Simple electronics made of micro-sized magnetic particles dispersed inside conductive materials can pull themselves back together using magnetic attraction if fractured.
"It's actually a pretty simple concept," said Amay Bandodkar at the University of California, San Diego, who led the research team. "This started when we asked ourselves, how can we simply implement a self-healing feature into existing electronics without making them unnecessarily complicated or expensive? This was our solution."
Bandodkar and colleagues experimented with various self-healing batteries, sensors, and circuits. Previous self-healing electronics which we showcased use conductive fluids that are released from capsules when a crack or rupture is detected to fill in the blanks. The UCSD team, however, used conductive graphite material mixed with small magnetic particles made from neodymium magnets. Both materials are dirt cheap and readily available. You can even get them from a supermarket, Bandodkar said.
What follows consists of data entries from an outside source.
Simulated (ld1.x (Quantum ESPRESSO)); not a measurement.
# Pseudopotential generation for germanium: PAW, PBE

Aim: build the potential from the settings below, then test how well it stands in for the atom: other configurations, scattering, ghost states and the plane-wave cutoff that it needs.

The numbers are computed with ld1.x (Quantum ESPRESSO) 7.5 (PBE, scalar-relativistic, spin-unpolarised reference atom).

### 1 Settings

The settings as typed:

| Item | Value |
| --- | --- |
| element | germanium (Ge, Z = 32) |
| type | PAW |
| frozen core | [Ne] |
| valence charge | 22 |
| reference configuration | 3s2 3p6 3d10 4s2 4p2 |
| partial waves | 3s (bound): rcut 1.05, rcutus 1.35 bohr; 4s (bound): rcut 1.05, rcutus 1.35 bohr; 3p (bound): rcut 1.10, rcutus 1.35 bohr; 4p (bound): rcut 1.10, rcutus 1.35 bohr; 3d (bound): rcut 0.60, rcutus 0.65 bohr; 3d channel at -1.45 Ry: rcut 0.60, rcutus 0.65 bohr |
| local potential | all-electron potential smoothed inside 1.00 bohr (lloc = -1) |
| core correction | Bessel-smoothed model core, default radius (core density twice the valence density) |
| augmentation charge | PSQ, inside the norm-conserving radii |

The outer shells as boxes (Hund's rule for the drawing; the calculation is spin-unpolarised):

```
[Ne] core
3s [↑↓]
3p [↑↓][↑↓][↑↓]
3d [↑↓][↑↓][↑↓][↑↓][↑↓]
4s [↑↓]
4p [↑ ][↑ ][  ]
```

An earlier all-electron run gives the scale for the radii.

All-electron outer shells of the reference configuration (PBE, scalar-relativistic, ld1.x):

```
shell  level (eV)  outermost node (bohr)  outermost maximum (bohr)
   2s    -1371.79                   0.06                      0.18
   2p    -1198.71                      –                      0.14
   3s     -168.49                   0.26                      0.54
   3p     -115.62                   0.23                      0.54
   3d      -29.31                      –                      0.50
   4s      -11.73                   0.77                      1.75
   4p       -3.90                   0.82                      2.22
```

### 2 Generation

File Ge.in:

Employing this magnetic mixture as a printing ink, the team 3-D printed simple electronics before subjecting them to a strong electromagnetic field. This is to ensure that all the microparticles are aligned in the same direction and, if displaced by a rupture, glue back together in their original orientation.
You can get an idea of how all of this works in the demonstration videos below.
It's worth noting that while the batteries and circuits can self-heal and continue operating normally afterward, cracks and fracture signs still show. You might not think much of that, but the other downside is that these electronics are essentially magnetic and in many situations, that's not acceptable. But Bandodkar is one step ahead of us and said the next version will come with electromagnetic shielding so users can breathe easily that their hard drives aren't in peril.